The company's turbo-back exhaust system is on hand here as well, which includes the 3-inch downpipe required for Stage 2 ECU tuning. The 3-inch stainless steel system features a high-flow catalytic converter and is a direct bolt-on system utilizing all the OEM mounting points. Though the performance increase it offers is negligible by the company's own admission, it does give the GTI a decidedly more imposing bark. "I like the exhaust because it is pretty quiet when cruising," Keyes says. "But when you get on it, it has a nice, deep tone that isn't annoying."
The company's cold-air intake system is a similar story, offering direct bolt-on fitment and high-quality 6062 and 5051 aluminum construction, along with a 33 percent increase in airflow over stock. But like the exhaust, its performance benefits are largely of the sonic nature, as the open element design makes the turbocharger's various whooshes and hisses more audible but offers little in the way of output gains.
Horsepower isn't the final word in performance, though. Upgrades like the company's intercooler kit—which boasts 64 percent more volume than stock and is far more resistant to heat soak while significantly reducing charge air temperature—should help this tuned GTI deliver consistent performance on the track during repeated lapping sessions. Similarly, Unitronic's Diverter Valve Relocation Kit moves the diverter valve away from the heat generated by the exhaust manifold to improve durability and responsiveness.
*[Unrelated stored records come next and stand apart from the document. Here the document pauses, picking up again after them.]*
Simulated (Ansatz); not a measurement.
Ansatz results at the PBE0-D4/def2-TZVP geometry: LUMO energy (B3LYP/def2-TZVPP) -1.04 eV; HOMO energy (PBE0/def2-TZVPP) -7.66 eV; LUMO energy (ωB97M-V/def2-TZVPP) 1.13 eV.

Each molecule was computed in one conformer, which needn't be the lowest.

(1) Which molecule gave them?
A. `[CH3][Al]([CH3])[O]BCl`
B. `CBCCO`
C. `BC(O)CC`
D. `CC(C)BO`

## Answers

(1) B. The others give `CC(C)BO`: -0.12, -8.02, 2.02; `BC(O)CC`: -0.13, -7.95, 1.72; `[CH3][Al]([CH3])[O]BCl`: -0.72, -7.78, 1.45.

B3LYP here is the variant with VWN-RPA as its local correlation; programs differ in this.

Unitronic's Stage 2 DSG software is the final piece of the puzzle, which increases the rev limiter to 7,000 rpm, sets the launch control system's parameters, and applies various tweaks to the DSG's software in order to improve responsiveness as well as driveability. "The Stage 2 DSG tune also got rid of the kickdown on the throttle," Keyes points out. "And it also gave me multiple launch control rpm options, so I can fine-tune launch control for different road surface conditions."
All of this sounded promising, but putting the car through its paces on some demanding stretches of road would allow us to get a real sense of these modifications' worth, so we headed to the San Gabriel Mountains northeast of Los Angeles to do just that.
Behind the Wheel
"Doing straight line pulls never gets old," Keyes quips as I dip generously into the throttle coming out of a low-speed bend. Indeed, a 40 percent increase in horsepower over stock is very noticeable, and this GTI now accelerates with haste similar to a MK7 Golf R—once the front tires find traction.
What's perhaps more impressive is the relative absence of torque steer, though I theorize that this might be attributed to the fact that the additional power is all coming from the turbocharger, and therefore off-the-line output is not dramatically different from stock. But the sudden surge of power from the boost is much more noticeable as a result, yet it's worth noting that the amount of revs required to get the turbocharger's attention remains similar to that of a stock MK6 GTI.
It sounds the business as well. The exhaust system is well tuned, offering a rorty yowl when pulling through the gears and settling down to a drone-free thrum while cruising. The intake plays a legitimate role in the aural theatrics as well, with the forced induction system adding some emotive, yet subtle, sounds to the mix when transitioning on and off throttle.
The software tweaks to the gearbox translate well, too, but in a more understated way. We've never considered Volkswagen's DSG transmission to be a slouch when it comes to shift speeds, but the Unitronic tune somehow feels more urgent and responsive without introducing any additional harshness. Having a few hundred extra revs to work with at the top end is nice as well, though the engine is done building more horsepower by about 6,000 rpm in both the stock and Stage 2 tunes, while peak torque with the Unitronic tune comes in around 3,000 rpm and levels off until about 4,500 revs, where it begins to gradually drop off.
From our time spent with Alex's GTI, it's hard to see much of a downside to Unitronic's Stage 2 package aside from the fact that it has the potential to elevate the motor's capability to a point where it's no longer balanced with the stock hardware found elsewhere on the car, like the factory brake setup on Keyes' GTI. "Those are next," he assures us. And therein lies the rub—once you start modifying a car, it can be hard to stop, because each time you improve one aspect of the vehicle's performance, it can exaggerate the weaknesses of others.
But after our seat time in Keyes' GTI, it's clear that Unitronic's powertrain tweaks deliver on the promise of OEM-like driveability while providing a significant boost in performance. Like most tuning outfits, Unitronic also offers each component separately, which allows owners to do their upgrades incrementally or simply pick and choose which components they want to add to their setup, and they're backed by both a 15-day satisfaction guarantee as well as limited lifetime warranty for the original purchaser.
At about $4,200 all-in before any applicable discounts (and without taking into consideration any installation costs) the package as a whole is a significant investment. But considering that the lion's share of actual performance gains are had from the Stage 2 ECU software and downpipe, the cost of entry to step up to this level of straight-line performance is significantly less than that, albeit without the benefits inherent to the rest of the package.